High fantasy is a tricky genre to navigate and can be full of narrative pitfalls. Often times entries in the genre tread too close to cliche, or delve too deep into their own lore all at once and lose the audience. It takes a strong storyteller to reach into the genre and pull out something genuinely special. Recently, I was able to get my hands on a 60 minute preview build of the upcoming Ash of Gods from the small dev team at Aurum Dust and I walked away feeling a deep craving for more.
Right off the bat, the striking art direction of Ash of Gods impresses. The bold, colorful palette makes the character art leap off the screen and the animation is surprisingly fluid. Ash of Gods’ art felt like a living cartoon, similar in the vein of Dragon’s Lair and more recently Banner Saga; high quality, hand drawn Disney-esque aesthetic abounds. However, don’t let the Disney comparison lead you to draw conclusions that this is a bright and cheery game. The very first cinematic features tons of graphic sword battling on an epic scale that was really a sight to behold.
After the beautifully rendered battle, Ash of Gods shows off a taste of its gameplay in the tutorial. Aurum Dust describes the game as “a turn-based RPG featuring a rogue-like storytelling and CCG elements.” Obviously, this is a lot to take in at once, but the game does a good job of showing off its basic gameplay mechanics quickly and letting the player explore their options.
A standard battle in Ash of Gods takes place on a tile grid similar to tactical RPGs such as Final Fantasy Tactics. On the grid you move your selected character and position them for whatever attack or buff will benefit them the most. You have two bars to watch for on every character, Health and Energy. If a character runs out of energy they are susceptible to 2x attacks so you have to watch out when you sprint across the play area and unleash power attacks. You can choose to attack an enemies health or energy directly, whichever puts you at the advantage depending on the enemy.
In the preview I got to use a few different character classes such as warrior, fighter, archer, assassin, etc. each with a different array of attacks. I was able to put my warriors up front and buff their defense while an archer sat in the back row and pegged enemies with arrows and an assassin was sent around the side of the play area. According to Aurum Dust, the full release of Ash of Gods will include over 50 character classes that have different relationships to each other in battle, for better or worse.
The card game elements come into play in Ash of Gods during the battles. When you choose your load out you can choose a hand of 5 cards to play at any moment during your turn. In the preview build I only got to use 2 different cards, an elemental attack and a buff. Functionally they work similar to spells, but they aren’t tied to any specific character and can be played during any of your characters turns. It was an interesting addition to the experience, but I personally thought that claiming it as a CCG element may have been a bit of an overstep. However, this could be expanded upon greatly in the final build.

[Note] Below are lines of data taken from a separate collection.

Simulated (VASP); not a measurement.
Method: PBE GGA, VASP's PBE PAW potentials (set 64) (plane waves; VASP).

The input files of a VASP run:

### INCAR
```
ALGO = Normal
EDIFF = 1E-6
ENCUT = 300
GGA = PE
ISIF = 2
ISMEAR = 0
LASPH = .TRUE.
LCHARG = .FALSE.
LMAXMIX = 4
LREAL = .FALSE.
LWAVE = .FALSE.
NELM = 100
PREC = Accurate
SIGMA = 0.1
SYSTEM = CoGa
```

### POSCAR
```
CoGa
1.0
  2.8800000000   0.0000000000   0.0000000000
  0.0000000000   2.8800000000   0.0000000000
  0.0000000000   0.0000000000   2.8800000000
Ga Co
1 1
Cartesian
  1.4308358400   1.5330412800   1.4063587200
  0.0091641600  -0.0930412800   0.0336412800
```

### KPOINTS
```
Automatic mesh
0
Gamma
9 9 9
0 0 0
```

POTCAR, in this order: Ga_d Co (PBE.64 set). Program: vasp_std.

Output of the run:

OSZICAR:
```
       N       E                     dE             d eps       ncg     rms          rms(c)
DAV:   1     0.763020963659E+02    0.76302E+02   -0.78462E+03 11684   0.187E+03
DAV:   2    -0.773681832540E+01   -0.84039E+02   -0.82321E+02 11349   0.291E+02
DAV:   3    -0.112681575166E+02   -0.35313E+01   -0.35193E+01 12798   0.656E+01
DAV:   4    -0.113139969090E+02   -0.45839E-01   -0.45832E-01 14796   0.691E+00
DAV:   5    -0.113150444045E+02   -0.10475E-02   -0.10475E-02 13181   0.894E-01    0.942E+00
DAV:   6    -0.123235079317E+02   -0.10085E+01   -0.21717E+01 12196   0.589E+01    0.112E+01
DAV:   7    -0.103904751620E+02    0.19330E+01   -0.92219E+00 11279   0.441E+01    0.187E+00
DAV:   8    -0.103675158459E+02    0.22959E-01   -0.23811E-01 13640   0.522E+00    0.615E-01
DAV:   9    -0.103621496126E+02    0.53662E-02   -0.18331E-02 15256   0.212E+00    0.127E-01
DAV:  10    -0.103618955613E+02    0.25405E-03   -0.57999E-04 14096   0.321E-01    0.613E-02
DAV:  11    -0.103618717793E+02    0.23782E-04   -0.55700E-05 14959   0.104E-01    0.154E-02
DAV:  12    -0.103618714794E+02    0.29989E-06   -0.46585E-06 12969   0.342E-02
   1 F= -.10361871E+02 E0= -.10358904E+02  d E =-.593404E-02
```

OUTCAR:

Ash of Gods is a very narrative heavy game, as one would expect from a high fantasy RPG. While the orchestral score is very beautifully done and fits the theme of the game, I feel that a solid amount of voice acting would lend a lot of credence to the vast amount of story that is told. The game’s big bad comes in the form of evil deities known as reapers that are seeking to cleanse the land that reappear after years and years of people thinking they had been eradicated. You control a ragtag group as they fight against seemingly insurmountable odds. Not to generalize too much, but it’s a similar setup to Game of Thrones and the Whitewalkers, but there is definitely enough in the lore to separate the worlds.
Speaking of Game of Thrones, Ash of Gods features rogue-like storytelling which means that any character can die at any time. Nobody is protected by a layer of plot armor. I found this out first hand in the last battle I had in the preview, when the character that I just spent so much time learning about was killed due to my poor tactical decisions and was gone forever.
Unfortunately, due to the short nature of the preview, I wasn’t able to get a good sense of how this perma-death mechanic would ultimately play into the overall narrative, but I am for sure interested. It’s a definite risk in killing off a main character, even more so when you could theoretically kill off every perceived main character and keep the story going. Ultimately, my main takeaway from the preview of Ash of Gods is that I need to play more Ash of Gods. As all of these elements tie together in interesting ways, I am infinitely curious to see the finished tapestry.
This preview is based on an early access copy provided by the publisher.